Superstition 'can hinder' black cat rehoming, says charity

Kizzy, a black cat at the Blue Cross Cambridge shelter
Image caption Kizzy, one of 19 black cats looking for new homes at the Blue Cross Cambridge shelter

Black cats are being overlooked for rehoming, because they lack the "cute factor", Cambridgeshire animal charities say.

Alan Maskell, manager of Cambridge Blue Cross, said the charity had taken in 15% more black cats than last year.

"Unfortunately we've seen more cats generally, partly for economic reasons, but black cats can take twice as long to rehome as other colours," he said.

"Superstition can also be a factor, as they can be both lucky and unlucky."

Lucy, a nine-year-old black cat, was brought into the shelter when her owner was no longer able to look after her.

"She's been with us for about two months, which is quite a long time. We usually rehome cats within a month," Mr Maskell said.

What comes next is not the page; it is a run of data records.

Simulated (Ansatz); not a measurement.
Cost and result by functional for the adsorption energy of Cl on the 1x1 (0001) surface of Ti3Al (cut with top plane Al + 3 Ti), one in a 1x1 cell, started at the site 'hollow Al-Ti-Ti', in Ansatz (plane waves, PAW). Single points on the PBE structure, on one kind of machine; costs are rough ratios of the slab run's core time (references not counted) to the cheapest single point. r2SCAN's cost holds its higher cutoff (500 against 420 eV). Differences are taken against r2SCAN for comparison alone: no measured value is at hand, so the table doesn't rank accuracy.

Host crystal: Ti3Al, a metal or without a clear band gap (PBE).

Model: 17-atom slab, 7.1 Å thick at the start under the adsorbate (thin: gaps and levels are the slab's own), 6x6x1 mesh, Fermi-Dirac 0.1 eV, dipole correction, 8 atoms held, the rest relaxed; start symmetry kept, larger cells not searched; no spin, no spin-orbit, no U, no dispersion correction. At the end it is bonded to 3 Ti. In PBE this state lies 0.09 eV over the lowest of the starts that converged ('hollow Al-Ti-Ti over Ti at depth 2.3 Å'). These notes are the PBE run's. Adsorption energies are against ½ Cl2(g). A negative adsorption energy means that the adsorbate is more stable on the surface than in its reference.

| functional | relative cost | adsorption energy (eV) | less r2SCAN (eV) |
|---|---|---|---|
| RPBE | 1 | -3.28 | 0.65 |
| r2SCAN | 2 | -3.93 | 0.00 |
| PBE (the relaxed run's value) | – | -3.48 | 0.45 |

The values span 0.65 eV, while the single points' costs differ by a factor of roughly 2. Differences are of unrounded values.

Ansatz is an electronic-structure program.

The shelter currently has 65 cats for rehoming. Of these, 19 are black and four have been at the shelter for over three months.

'Good omen'

"Some people believe black cats are unlucky, but it rather depends on which part of folklore you go for, and which part of the country you're from," said Mr Maskell.

"A black cat turning up unexpectedly at a house in Scotland is usually regarded as a good omen, whereas one turning up in this area often means that it's going to end up at this shelter at some point.

"There's a big tradition of them as witches' familiars, but they're also supposed to be protectors for younger witches and wizards, so that's a good reason for having them."

Beverley Street, of Wood Green animal shelter in Cambridgeshire, said the charity had not seen a significant increase in its intake of black cats, but agreed the animals took longer to rehome.

"They are generally overlooked by members of the public looking for tabby, ginger or white cats because of the 'cute' factor, regardless of their personalities."